Rolls-Royce Appoints BP Director As Chairman, But SFO Probe Still Hangs Over The Engine Giant

Engine maker Rolls-Royce has posted its 10th year in a row of rising underlying profits - up 24% to £1.4 billion - and announced BP director Ian Davis as its new chairman.

Davis - a former McKinsey man - is well placed to deal with crises having joined BP just a week before it was forced to deal with the Gulf of Mexico Deepwater Horizon oil spill disaster in 2010. He will take over on 2 May, when Sir Simon Robertson steps down after eight years.

His crisis handling will come in handy, as Davis joins Rolls-Royce at a difficult time - in December 2012 it revealed it was being investigated by the Serious Fraud Office over bribery allegations relating to its business dealings with overseas customers.

No update on the probe was offered this morning, but it's understood veteran lawyer Lord Gold has begun reviewing the company's compliance procedures in the past two weeks.

"Impressive as they may be, today's figures from Rolls Royce are just the backdrop to broader issues affecting the iconic engineering giant," Nick Hood, business analyst at Company Watch, told the Huffington Post UK.

"The incoming chairman will find his Inbox clogged with the implications of simultaneous regulatory scrutiny in both the UK and the US, although he brings with him a wealth of relevant experience not least from his time on the board of BP and as the former head of McKinsey.

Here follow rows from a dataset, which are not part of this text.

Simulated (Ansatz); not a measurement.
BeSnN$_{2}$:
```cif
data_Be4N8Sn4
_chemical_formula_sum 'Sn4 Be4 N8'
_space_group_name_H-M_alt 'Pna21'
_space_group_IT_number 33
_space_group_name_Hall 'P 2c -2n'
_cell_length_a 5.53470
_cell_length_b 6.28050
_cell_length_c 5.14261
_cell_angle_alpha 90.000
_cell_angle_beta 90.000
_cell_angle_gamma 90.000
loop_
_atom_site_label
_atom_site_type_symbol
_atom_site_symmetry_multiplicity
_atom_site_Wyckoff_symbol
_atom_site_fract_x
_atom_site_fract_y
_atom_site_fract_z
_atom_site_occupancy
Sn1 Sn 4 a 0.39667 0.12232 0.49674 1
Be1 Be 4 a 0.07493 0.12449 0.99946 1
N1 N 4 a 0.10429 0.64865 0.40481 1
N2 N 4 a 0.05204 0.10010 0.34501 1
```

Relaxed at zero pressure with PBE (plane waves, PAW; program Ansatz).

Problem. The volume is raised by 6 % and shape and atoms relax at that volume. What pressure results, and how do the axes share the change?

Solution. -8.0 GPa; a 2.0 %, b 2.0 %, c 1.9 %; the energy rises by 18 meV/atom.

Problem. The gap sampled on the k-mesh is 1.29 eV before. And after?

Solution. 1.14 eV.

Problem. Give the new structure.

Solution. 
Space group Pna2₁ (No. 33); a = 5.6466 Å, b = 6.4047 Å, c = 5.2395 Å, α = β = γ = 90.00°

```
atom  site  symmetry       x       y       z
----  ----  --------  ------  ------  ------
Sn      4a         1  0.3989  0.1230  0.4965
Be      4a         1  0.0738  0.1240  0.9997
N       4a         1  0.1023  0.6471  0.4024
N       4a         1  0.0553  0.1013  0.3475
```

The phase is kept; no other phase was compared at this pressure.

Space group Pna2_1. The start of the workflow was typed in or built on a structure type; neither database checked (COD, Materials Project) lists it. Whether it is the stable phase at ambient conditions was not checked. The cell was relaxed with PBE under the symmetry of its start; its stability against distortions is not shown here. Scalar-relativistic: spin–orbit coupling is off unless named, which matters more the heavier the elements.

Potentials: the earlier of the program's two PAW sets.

"The company is fearing the worse, admitting that it may face prosecution in the UK. But for shareholders, the greater worry is management distraction at a time when there is such uncertainty in its key markets and such restrictions on the spending plans of governments around the world."

The group, which has major sites at Derby and Bristol, employs around 45,000 people worldwide. It expects "good growth" to continue into 2013, thanks in part to the strong demand for its Trent aircraft engines, which helped its order book rise 4% to £60.1bn in 2012.

Last year saw the engine-maker add £16.1bn worth of new contracts, including £10.3bn in its civil aerospace division, £1.6bn in defence aerospace and £3.3bn in marine.

There were concerns that the recent grounding of Boeing's 787 Dreamliner jet - which will be powered by Rolls-Royce Trent 1000-TEN engines from 2016 - would impact on the group's future profits forecast, but Rolls chief executive John Rishton insisted the issue had "virtually no impact" on the group.

Roger Johnston, head of industrials at Edison Investment Research, told Press Association: "Rolls has produced another strong set of results, highlighting the benefits of the decade-long strategy, providing consistent results in all economic conditions."